It was great to be able to do this in person. The Three Rings team – now about a dozen of us in the core team, with several dozen more among our testers – is increasingly geographically disparate, and rather than face-to-face communication we spend a lot of our time talking to each other via instant messengers, email, and through the comments and commit-messages of our ticketing and source control systems! But there’s nothing quite like being able to spend a (long, hard) day sat side-by-side with a fellow coder, cracking through some infernal bug or another and talking about what you’re doing (and what you expect to achieve with it) as you go.

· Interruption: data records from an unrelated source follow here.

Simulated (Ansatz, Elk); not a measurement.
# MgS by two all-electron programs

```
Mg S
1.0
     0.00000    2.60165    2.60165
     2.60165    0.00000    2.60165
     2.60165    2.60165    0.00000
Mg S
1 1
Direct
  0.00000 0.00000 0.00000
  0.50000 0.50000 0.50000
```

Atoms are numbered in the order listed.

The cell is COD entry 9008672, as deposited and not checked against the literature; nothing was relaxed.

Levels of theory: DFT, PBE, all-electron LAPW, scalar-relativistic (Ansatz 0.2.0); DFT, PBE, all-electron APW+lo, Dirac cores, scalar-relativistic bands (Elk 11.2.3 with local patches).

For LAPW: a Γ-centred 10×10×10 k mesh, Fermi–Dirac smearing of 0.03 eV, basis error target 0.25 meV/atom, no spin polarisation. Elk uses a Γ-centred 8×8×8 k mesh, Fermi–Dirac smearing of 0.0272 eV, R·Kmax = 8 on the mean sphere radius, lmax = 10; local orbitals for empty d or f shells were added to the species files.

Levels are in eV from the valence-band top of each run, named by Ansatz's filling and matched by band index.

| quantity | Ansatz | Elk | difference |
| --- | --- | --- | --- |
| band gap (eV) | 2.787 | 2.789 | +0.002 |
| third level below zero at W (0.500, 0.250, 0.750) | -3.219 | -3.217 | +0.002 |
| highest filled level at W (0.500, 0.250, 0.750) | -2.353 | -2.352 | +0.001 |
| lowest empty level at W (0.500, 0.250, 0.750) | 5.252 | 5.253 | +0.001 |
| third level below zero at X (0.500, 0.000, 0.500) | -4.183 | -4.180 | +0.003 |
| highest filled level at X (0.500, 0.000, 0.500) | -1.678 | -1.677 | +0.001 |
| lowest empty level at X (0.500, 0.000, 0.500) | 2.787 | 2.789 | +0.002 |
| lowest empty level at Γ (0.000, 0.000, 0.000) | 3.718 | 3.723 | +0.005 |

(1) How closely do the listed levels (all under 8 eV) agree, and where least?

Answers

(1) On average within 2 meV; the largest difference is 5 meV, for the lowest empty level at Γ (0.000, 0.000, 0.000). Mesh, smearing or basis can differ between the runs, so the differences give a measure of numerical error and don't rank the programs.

I didn’t personally get as much code written as I’d have liked. But I was pleased to have been able to support three new developers, who’ll go on to collectively achieve more than I ever will. It’s strange to look back at the early 2000s, when it was just me writing Three Rings (and Kit testing/documenting most of it: or, at least, distracting me with facts about Hawaii while I was trying to write the original Wiki feature!). Nowadays Three Rings is a bigger (and more-important) system than ever before, supporting tens of thousands of volunteers at hundreds of voluntary organisations spanning five time zones.
I’ve said before how much it blows my mind that what began in my bedroom over a decade ago has become so critical, and has done so much good for so many people. And it’s still true today: every time I think about it, it sends my head spinning. If that’s what it’s done in the last ten years, what’ll it do in the next ten?